How can I deploy rolling OS upgrades & reboots with Puppet or MCollective?

I'm looking for the best way to perform regular rolling upgrades for my infrastructure.

Typically, this involves doing this on each host, one at a time:

sudo yum update -y && sudo reboot

But, I'm hitting limits of that being a scalable.
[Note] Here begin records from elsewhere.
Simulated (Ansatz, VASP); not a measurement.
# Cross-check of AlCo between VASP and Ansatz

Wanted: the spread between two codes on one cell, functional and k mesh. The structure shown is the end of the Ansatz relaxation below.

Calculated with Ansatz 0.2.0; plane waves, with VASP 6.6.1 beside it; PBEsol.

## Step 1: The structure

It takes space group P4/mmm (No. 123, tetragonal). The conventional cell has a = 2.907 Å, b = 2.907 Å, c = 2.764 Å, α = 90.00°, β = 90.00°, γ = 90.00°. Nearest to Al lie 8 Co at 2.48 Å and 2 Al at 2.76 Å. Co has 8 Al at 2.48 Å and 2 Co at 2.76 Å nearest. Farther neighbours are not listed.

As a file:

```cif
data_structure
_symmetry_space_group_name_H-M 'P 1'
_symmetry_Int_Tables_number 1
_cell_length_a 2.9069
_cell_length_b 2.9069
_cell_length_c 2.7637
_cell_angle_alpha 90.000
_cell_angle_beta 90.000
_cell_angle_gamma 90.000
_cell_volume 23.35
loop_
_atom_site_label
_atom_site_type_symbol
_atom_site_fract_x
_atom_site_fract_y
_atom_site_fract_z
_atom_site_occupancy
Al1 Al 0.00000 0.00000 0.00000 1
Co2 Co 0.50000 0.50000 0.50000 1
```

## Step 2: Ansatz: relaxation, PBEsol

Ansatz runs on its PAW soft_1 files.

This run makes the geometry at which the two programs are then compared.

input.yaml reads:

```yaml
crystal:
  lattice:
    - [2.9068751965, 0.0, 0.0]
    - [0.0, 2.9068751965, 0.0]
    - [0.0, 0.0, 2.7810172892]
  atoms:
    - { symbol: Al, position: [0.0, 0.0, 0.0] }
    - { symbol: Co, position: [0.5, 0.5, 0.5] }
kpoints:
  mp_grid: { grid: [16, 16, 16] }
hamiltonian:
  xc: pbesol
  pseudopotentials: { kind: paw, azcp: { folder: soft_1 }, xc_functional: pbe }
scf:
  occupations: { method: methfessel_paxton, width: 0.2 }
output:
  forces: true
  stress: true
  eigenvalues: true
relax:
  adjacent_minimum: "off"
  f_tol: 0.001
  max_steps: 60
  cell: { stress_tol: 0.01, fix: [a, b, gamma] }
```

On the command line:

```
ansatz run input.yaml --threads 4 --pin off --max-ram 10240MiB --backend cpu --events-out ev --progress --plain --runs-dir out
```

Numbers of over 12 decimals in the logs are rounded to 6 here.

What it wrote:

I want to only reboot one node at a time within each of my roles, so that, say, I don't take down all of my load balancers, or DB cluster members, at the same time.

Ideally, I'd wanna do something like:

for role in $(< roles_list.txt) ; do
    mco package update_all_and_reboot \
        --batch 1 --batch-sleep 90 \
        -C $role -F environment=test
done

But, that doesn't quite seem to exist. I'm not sure if using the "shell" agent is the best approach, either?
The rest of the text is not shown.